MAXIMUM INK: As a female songwriter who plays a mean rock guitar who can I compare you to that would make you blush and who would make you scowl?

ELLEN KEMPNER: Well there are plenty of people you could compare me to that would make me blush, like Albert King, Annie Clark, Matt Sweeney etc.. Honestly, I feel that anyone who plays a “mean rock guitar” has qualities that I don’t feel fit enough to judge to the point of scowling!

MI: Your new album, “Dry Food,” is full of shifting rhythms and unpredictable dynamics. Do songs come to you with these ideas from the start, get worked out in the writing process, in the studio or the stage?

EK: I never perform anything in the studio or on stage until I’m completely confident in what I’ve written, partially because I’m an anxious perfectionist. As far as dynamics go, that’s usually something that comes to me from the start of a song, whereas shifting rhythms tends to be part of the editing/writing process.

MI: Having started out as a solo artist who played most of her instruments what is it like to relinquish control to three other people? What prompted you to make that leap?

EK: I still for the most part consider myself a solo artist actually, because through lineup changes I have retained the majority of creative control. I usually write a song and then demo out all the instruments myself and then leave it to my bandmates to play them better than I can (i.e. Drums haha)

MI: “Dry Food,” seems to speak from the heart, have you ever started a song based on a feeling you since felt was misplaced or trite?
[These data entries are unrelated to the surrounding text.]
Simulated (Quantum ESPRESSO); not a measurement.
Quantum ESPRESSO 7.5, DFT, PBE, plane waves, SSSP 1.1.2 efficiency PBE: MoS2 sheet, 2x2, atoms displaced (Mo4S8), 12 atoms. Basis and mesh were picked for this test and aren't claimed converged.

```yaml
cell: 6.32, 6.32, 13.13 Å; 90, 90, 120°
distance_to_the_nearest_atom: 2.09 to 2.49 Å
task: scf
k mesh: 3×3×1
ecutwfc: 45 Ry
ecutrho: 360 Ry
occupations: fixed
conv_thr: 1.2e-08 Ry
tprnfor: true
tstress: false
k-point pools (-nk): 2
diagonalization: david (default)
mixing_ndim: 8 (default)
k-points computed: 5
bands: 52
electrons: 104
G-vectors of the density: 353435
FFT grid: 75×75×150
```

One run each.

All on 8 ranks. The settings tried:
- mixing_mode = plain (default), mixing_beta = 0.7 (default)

EK: I’ve definitely started plenty of songs that way but those are the ones I tend to discard. Total, I wrote probably at least 40 songs leading up to Dry Food but picked those eight because they seemed the most genuine and expressed what I wanted to express most clearly. 

MI: Your lyrics show an appreciation for language’s playful nature, are there any specific books from your childhood still informing your current aesthetic?

EK: Really funny you would ask that because I was just looking over some books in my childhood bedroom last week. I can’t say that I’m directly inspired by those books today but looking back on them I was actually surprised to see how much of the language and strange weirdo plot lines seemed to have stuck with me through the years. The ones that stood out in particular were Caps For Sale, A Bad Case of the Stripes, and The Giant Jam Sandwich.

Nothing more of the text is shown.